I used to talk to death face-to-face at least twice a week. His mask was made of course black leather, had silver wings darting from either of the eye sockets and laced up in the back with five dirty white strings.

When I moved in next door to Earl Patrick Freeman he was introduced to me simply as Patty. Although I would never call him anything else, I came to know him as much, much more. Patty Ryan, Bud Freeman, Ace Freeman, and the Zebra Kid was a 5'10", 305lb former professional wrestler who could tell stories about the good old days until the rain stopped falling in Vancouver.

Patty was an anomaly; a circle and a square. He was a titan of a man with hands the size of old portable typewriters and just as scarred. More than just straight rights and leg drops, he'd received no formal education but had an informed answer for every question. With a toothpick spinning like a fresh idea in the corner of his mouth, he routinely swept through obscure categories in Jeopardy! before turning the show off and declaring that it bored him. He could speak on any subject, from the Kennedys to the Protestant Reformation, with a combination of keen understanding and ringside wit that kept all around him enthralled.

Patty also had the savage, gray-eyed glare of a hardened tough guy that kept everybody slightly off balance. He once told me about brawling his way out of a bar in Northern Quebec after a pack of snarly lumberjacks insisted on picking a fight with him and massive fellow wrestler Jean Ferre. Ferre, Patty said, had the most gentle soul of any of the hundreds of men he'd traveled with and never fought outside the ring despite being routinely challenged. But that night one lumberjack swung a pint glass at him. "Jean split that hick open from forehead to chin with one punch," Patty marveled in recollection. "One punch…". Later, Ferre would hack his way out of those back woods and be known all over the world as Andre the Giant. Although he battled his whole life and won his share of scraps, Patty never fared quite so well.

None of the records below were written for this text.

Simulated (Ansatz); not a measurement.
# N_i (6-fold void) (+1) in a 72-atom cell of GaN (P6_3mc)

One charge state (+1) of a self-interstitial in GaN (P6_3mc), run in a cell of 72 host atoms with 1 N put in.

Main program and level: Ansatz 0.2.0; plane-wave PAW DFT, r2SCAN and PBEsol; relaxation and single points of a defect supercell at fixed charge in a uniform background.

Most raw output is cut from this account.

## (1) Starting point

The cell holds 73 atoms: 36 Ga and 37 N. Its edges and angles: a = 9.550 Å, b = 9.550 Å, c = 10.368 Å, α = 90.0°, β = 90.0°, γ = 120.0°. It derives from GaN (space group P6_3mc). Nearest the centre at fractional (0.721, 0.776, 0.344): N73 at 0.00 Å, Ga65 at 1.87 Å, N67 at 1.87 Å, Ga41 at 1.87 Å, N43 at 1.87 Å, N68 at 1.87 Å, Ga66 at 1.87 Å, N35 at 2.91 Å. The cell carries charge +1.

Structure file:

At 55, the bones of Patty's knees were splintered to points sharp as the barbs of raspberry brambles and his arteries were filled with the silt of a diet that consisted of a regular course of 'whatevers'. Such is life when rowing the asphalt waterways of the road for Stu Hart, Al Tomko, and Vince McMahon, he said. About a year into our relationship it became obvious to me that I was actually watching Patty die.

Once when I was walking home from school I found Patty halfway up the hill that led to our homes. He was hunched at a 90 degree angle, hands stuck to the darkening grey of his track pants and gasping for breath like an eight-year-old bulldog. When I stopped to ask him how he was he growled and glared with such ferocity that I left him there to wage his war alone. I later found out that he was spending hours just trying to make it around the block.

Routinely, I would walk across the cracked concrete patio that separated the entrances of our low-rent townhouses, knock on Patty's door and wait for the thud of footsteps and the mixed scent of shag carpet and bacon fat to welcome me in. Whenever I wanted to get away from my bickering parents I went over to Patty's place. Not once was I turned away. Those visits stretched from hours into days and kept me off the streets of the lower-income district of the suburbs where I would otherwise have been breaking into cars or guzzling cheap booze with one of my many troubled friends.

As I sat there Patty calmly told me of the nameless drifters who'd make a couple of bucks to enter the squared circle and watch the so-called stars circle above their heads. He described how broken they all ended up looking with their noses bloodied and their eyes stinging with sweat and hard-to-admit tears. Each had their own reasons for joining the brutal circus, Patty said. Many were drug addicts or alcoholics and some just had mouths to feed one way or another. Others still just thought they'd walk into the ring and steal the cash by flopping early. That was never, ever the case, he explained. Everybody who joined this circus paid a very real price. Only the hardest and most desperate remained. As difficult as it was for me to believe as I listened to the sensitive tellings of his life, I guess Patty was one of those.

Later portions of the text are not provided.